Aug 3, 2020

Waiting and Fasting

This past weekend's gospel reading about Jesus feeding the 5,000 included some very tangible

echoes of the Eucharist. The same four-fold action that happens in front of the large crowd mirrors Jesus’ movements in the Upper Room. He takes bread, blesses it, breaks it, and gives it to the gathered assembly. 

At a moment when many are still fasting from Communion and participating in virtual worship, the story of the feeding of the 5,000 engages a deep and soulful yearning. 

In my sermon, I shared a few things I miss about receiving the Eucharist. I've supplemented this list and offer them to you below. I'm sure you have others from your own experience and context. 

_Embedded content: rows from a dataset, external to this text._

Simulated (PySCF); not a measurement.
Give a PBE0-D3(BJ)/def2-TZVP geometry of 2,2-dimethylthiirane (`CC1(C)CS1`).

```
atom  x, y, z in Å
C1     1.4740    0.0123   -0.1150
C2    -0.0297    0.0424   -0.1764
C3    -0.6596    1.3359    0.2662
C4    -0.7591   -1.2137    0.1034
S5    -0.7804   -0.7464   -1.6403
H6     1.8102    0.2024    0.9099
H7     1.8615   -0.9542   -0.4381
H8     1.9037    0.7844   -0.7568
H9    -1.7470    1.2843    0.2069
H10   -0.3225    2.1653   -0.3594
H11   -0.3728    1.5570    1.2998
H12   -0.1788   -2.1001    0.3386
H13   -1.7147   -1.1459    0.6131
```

  • I miss the altar guild reverently placing the chalice and paten on the altar and veiling the vessels with care and devotion. 
  • I miss young acolytes struggling to light the tall candles, especially when they’ve recently been replaced with new ones. 
  • I miss our Verger racing around before the service making sure we have enough wine and wafers to feed everybody. 
  • I miss the unspoken action of the Eucharistic table setting during the offertory anthem.
  • I miss saying a quiet prayer as the server ritually washes my hands before the Great Thanksgiving. 
  • I miss that brief silence - just a beat - after I raise my arms in prayer and gaze out upon the congregation before the words pour forth.
  • I miss consecrating the elements at the altar, using the ancient manual acts that are both so familiar and meaningfully mysterious. 
  • I miss momentarily losing my place in the altar book and then quickly and, usually seamlessly to the naked eye, finding it again.
  • I miss the well-worn cloth strips used to mark the book, which I still never trust anyone else to set. 
  • I miss the silent choreography with and among the other clergy at the altar. 
  • I miss looking out at the congregation and seeing the familiar faces of people I care so deeply about as I elevate the silver vessels. 
  • I miss looking out at the congregation and seeing the familiar faces of people I care so deeply about as I elevate the silver vessels. 
  • I miss communicating the altar party, especially the wide-eyed look of the newest acolyte. 
  • I miss offering the sacrament first to the choir before they return to their pews to sing the communion anthem and lead the Eucharistic hymns I never get to sing, but often hum along to as I go from one side of the rail to the other. 
  • I miss offering the gifts of God for the people of God. 
  • I miss the pride our ushers take in orchestrating the orderly movement of parishioners from pew to altar rail. 
  • I miss seeing outstretched hands at the communion rail, some covered with magic markers, others covered with wrinkles, and most somewhere in between.
  • I miss the very real presence of Jesus in my own life that only comes through the reception of the Eucharist. 
  • I miss fulfillment of the deepest yearning of my soul. 

We wait. We fast. Yet Jesus abides even in the wilderness. And I take solace in that.